The new temporary labour migration regime was imperfect and did not address the root causes of territorial stratification of labour resources. The passport and domicile registration provided tools for creating hierarchies of distribution for consumer goods, labour power, and the development of enterprises. Perevedentsev challenged one Gosplan official to run an experiment by changing one regime city to an open one to see if the problems of labour distribution solved themselves. The official categorically refused to entertain such an idea. 32 Instead of opening closed cities, Gosplan enabled a system of temporary labour recruitment, but local enterprises and soviets provided pathways to gaining permanent domicile registration.
Soviet Socialist Stars
The migration regime of issuing temporary domicile registration to workers from beyond Moscow’s borders remained intact until the end of the Soviet period, but how Soviet authorities implemented this system changed. During the 1970s, this migration regime filled chronic labour shortages in Moscow but attempted no structural overhaul of the passport and domicile registration system that exacerbated this problem. However, local authorities and enterprises in Moscow enacted this migration regime in a manner that embraced the values of developed socialism – primarily an emphasis on the cultural development of youths through education, excursions, and physical fitness. The dormitory with its high concentration of young labour migrants became the central laboratory for this development.

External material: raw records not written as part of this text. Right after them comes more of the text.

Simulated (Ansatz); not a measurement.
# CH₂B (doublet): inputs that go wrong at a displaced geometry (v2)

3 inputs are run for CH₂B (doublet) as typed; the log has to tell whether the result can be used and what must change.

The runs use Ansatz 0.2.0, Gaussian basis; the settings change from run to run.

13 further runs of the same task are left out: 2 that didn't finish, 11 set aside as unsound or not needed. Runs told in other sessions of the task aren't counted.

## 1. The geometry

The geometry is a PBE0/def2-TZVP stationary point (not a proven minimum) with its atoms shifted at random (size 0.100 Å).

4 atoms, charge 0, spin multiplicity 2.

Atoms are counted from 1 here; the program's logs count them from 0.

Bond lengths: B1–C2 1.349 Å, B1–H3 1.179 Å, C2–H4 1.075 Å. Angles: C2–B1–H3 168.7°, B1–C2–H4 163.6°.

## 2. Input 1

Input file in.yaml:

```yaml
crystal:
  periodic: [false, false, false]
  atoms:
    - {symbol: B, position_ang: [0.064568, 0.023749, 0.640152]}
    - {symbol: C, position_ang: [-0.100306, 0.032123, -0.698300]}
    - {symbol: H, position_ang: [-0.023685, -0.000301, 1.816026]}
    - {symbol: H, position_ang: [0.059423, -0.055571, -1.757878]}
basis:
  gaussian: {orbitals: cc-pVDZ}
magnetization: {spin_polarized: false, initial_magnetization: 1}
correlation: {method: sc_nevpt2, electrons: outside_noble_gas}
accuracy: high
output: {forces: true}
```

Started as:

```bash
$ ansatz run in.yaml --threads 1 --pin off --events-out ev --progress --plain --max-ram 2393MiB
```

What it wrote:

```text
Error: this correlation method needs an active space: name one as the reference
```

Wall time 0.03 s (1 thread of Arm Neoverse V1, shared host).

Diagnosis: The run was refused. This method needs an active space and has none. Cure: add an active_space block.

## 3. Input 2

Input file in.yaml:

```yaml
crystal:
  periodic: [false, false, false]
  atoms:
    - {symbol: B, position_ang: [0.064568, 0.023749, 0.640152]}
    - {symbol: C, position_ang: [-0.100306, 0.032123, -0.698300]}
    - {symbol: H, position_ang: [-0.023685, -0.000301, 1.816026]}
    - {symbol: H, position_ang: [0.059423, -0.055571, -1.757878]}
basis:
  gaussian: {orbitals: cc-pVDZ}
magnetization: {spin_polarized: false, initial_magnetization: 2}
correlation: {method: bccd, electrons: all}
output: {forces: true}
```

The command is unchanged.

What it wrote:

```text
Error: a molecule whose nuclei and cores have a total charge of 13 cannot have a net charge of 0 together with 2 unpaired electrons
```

These cultural programmes, led by the vospitatel mentioned in the introduction, engaged with the values of developed socialism and the Soviet way of life. Brezhnev argued that developed socialism marked the completion of building socialism, and socialism as it existed would slowly perfect itself into communism. 33 He defined the Soviet way of life as ‘an atmosphere of genuine collectivism and comradeship, solidarity, the friendship of all the nations and people of our country, which grows stronger from day to day, and moral health, which makes us strong and steadfast.’ 34 These values invoked socialism not only as a means of distributing material goods but also as the development of a superior set of values. In particular, fostering collectivism would increase the wellbeing of the Soviet Union and its individuals.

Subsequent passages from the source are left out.